In Germany, and by extension across the whole EU, the battle for banana ‘concepts’ is at its fiercest since Lidl announced in 2018 that it was changing its 100 per cent Rainforest Alliance strategy to 100 per cent Fairtrade across Europe.
Meanwhile, Aldi has brought together its two companies (North and South) to buy bananas in a single annual contract for the more than 20 countries in which it has stores. The company made headlines in October 2018 when it became known that it was cutting “at least 50 euro cents” off the (already low) price it expected suppliers to accept for its 2019 contract.
The effects are currently being felt by workers in the plantations of supplier countries like Costa Rica, where even greater upward pressure on productivity and downward pressure on wages are becoming intolerable.
German minister of economic development and cooperation Gerd Mueller denounced the company’s behaviour, comparing Aldi’s move with Lidl’s shift in the opposite direction. As a fellow member of the World Banana Forum, Aldi is under pressure from the whole industry to review its purchasing practices ahead of new contract negotiations.
Meanwhile in the UK, Europe’s second-biggest banana market, Asda’s attempt to buy Sainsbury’s looks unlikely to proceed. Between them, the two would have controlled one-third of the UK’s grocery market.
In order to keep pace with Asda, Sainsbury’s has been losing money on every box of loose bananas sold since 2012, selling Fairtrade-labelled fruit at well below the cost of purchase, a practice not allowed in most of Europe.
Aldi and Lidl have taken market share from the “big four”, their hard discount model now occupying fourth place behind Tesco, Sainsbury’s and Asda, ahead of Morrisons.
In France, consumer prices have remained much higher, leaving more room for manoeuvre when it comes to a fairer distribution of value along the chain.
Carrefour, with stores in 30 countries on five continents, is now rolling out a far more visionary strategy, with around one-third of its sales coming from organic and Fairtrade. It is leading a process of agro-ecological conversion with all its international suppliers.
By 2022, all the group’s banana suppliers will need to produce credible conversion plans, including radical agrochemical reduction, with technical support from the world’s leading tropical fruit research institution, Cirad.
By introducing bananas produced in ‘polyculture’ systems developed by small farmers in South America, retailers Carrefour and Morrisons are showing the way. ‘Polyculture’ means producing ecological bananas in combination with cocoa, citrus, other tropical fruits, tree crops and even livestock in some small farms.

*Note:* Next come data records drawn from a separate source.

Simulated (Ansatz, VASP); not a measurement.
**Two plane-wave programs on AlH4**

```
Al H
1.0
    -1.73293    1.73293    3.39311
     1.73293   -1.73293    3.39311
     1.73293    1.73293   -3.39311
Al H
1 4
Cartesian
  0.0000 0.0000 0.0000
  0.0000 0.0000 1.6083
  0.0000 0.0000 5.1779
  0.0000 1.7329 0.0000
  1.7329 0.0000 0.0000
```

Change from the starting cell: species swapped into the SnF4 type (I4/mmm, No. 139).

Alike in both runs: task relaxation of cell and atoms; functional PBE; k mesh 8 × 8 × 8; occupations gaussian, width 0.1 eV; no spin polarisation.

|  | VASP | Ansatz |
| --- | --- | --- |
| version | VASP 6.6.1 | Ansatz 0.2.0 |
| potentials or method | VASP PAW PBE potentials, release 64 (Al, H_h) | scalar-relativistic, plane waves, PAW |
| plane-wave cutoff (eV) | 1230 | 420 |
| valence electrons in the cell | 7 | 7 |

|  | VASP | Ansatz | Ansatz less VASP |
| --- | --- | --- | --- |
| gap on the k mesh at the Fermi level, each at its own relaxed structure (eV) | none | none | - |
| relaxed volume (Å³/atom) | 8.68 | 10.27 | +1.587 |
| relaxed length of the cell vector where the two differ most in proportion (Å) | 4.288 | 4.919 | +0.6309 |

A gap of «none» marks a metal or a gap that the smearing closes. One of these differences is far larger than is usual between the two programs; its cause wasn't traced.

Big tropical fruit companies like Chiquita and Compagnie Fruitière have started to explore the role they will play as global citizens in contributing to household food security in both cities and rural areas, alongside the tens of millions of smallholders who depend on bananas and plantains.
This more inclusive vision, beyond large-scale monoculture for the markets of richer countries, represents a real shift as debates about feeding mega-cities like Kinshasa, Lagos or Cairo gather pace.
Could it be that we are on the brink of real systemic change in this most emblematic of globalised industries? Could 2020 see a real “race to the top” emerging at last?